If you have read any of my other articles about the use of the local languages or English only approaches to Indigenous education (pt1, pt 2) then you will already know how I feel about such a dis-empowering approach to education. But what is most troubling is that a large portion of Territorians and other Australians seem to support the rhetoric expressed by the minister Marion Scrymgour. She argues that Indigenous languages have no place in teaching literacy and numeracy in schools, and therefore the first 4 hours of every school day must be in English. After talking to a few people, and media watching on the issue, it seems that support for the Government’s position is based on a few misunderstanding about the learning that is actually happening on community. Let’s briefly explore the reality behind these assumptions about the bilingual and remote community schools this policy will most effect.
Misunderstandings about literacy education on remote communities.
- The children in remote and bilingual schools are not being taught English.
Reality:The children on remote communities and in bilingual schools are taught English and grow up with the ability to speak English and write english. The problems are that many have a limited vocabulary, poor written literacy and numeracy skills.
- Bilingual schools are teaching in local languages
Reality: Bilingual schools are unable to train, and thus do not have, specialist teachers who know the local Indigenous language. You would be forgiven for thinking it should be otherwise. They are provided with funding for only one linguist and the rest relys on the linguistic skill of locally employed indingeous teacher aids who recieve little additional training.
- Children in remote communities are not being taught in English.
Reality: English is the language spoken by almost all teachers in remote Indigenous classrooms already. If there is any education using the local language, it is provided by Teacher Aids from the local community. Conssequently at least 50% of education has been taught in English for the last 30 years. Teaching in english has not help indingeous kids learn to speak or read english well.
- Someone out there wants to stop English being taught.
Reality: No one, including Indigenous groups, have argued against Aboriginal and Torres Strait Islanders being taught English. Aboriginal people have always asked to be taught English.

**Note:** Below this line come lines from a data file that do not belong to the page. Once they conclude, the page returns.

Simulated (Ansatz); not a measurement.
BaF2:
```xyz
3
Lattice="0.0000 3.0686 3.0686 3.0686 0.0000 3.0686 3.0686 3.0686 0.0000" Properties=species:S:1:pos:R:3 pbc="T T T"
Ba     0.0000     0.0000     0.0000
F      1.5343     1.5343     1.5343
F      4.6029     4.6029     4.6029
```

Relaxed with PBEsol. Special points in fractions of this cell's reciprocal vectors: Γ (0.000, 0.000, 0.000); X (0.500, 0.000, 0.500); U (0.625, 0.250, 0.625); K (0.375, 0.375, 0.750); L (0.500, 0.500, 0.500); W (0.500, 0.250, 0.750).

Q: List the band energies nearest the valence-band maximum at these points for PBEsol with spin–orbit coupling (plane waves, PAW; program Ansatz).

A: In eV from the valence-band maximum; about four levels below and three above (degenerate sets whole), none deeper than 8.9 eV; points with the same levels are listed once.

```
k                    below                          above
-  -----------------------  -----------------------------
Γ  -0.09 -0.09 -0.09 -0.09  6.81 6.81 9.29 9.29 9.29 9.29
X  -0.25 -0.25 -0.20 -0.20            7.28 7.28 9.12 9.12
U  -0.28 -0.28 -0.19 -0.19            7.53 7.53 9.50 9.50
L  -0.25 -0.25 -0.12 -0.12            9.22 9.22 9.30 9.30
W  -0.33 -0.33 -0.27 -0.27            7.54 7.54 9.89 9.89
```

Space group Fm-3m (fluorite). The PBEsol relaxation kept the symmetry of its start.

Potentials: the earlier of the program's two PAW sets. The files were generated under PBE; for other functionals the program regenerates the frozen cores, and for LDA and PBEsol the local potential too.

- The forcing of teachers to use English in the classrooms is new policy that has not been tried before.
Reality: This is not the first time a policy like this has been introduced. The education department introduced a policy of English only education (100% of the time) about 4-5 years ago. It did not apply to bilingual schools, but in a number of bilingual schools new priniciples encouraged the use of english in class rooms. Schools that currently use english only models did not perform better than the bilingual schools in recent tests.
- The current thinking in the NT and around Australia seems to be that the best way to teach a new language is to force people to listen to it as much as possible.
Reality: Such an approach only works if the student is immersed in the language and removed from peer groups that speak their first language That is, for immersion to be successful at teaching English, the kids must be taken away from their families and friends – Australia has been there done that, No thanks.
Reality: We do not use this approach when we teach foreign languages to English first language speakers. Have you ever learnt French or Indonesian at school or university. What do we do? We teach the new language using the student’s first language, English. Why? Because language acquisition is fastest if it is charted in the first language – eg. djugu = contract, guyaŋa = think… you just learnt 2 new words in a new language using your first langauge. Untill the student has a good grasp on the langauge we must use structured programs that teach English using the language the students already know. Why don’t we do this in Indigenous schools?
- Indigenous languages are not powerful or accurate enough to teach difficult English concepts.
Reality: Indigenous languages are highly effective, accurate and contain all the meanings necessary to teach mathematical, scientific and humanitarian subjects. I know this because I teach economic literacy, governance and germ theory using an Indigenous language
- We have to do something. We have tried almost everything.
Reality: The one policy no government has ever implimented to solve low literacy and numeracy rates in Australian remote Indingenous schools is the training of EFL teachers to use local Indigenous languages to teach english and other subjects. This would enable true bilingual education rather than what actually happens today.
Considering that mainstream support, rather than research and local community knowledge, tend to drive government policy it is possible that these misunderstandings or assumptions are driving the current push to once again force english only environments on children in remote Indigenous schools. I hope this clarifies the issue for you and helps you to explain some of the issues to others.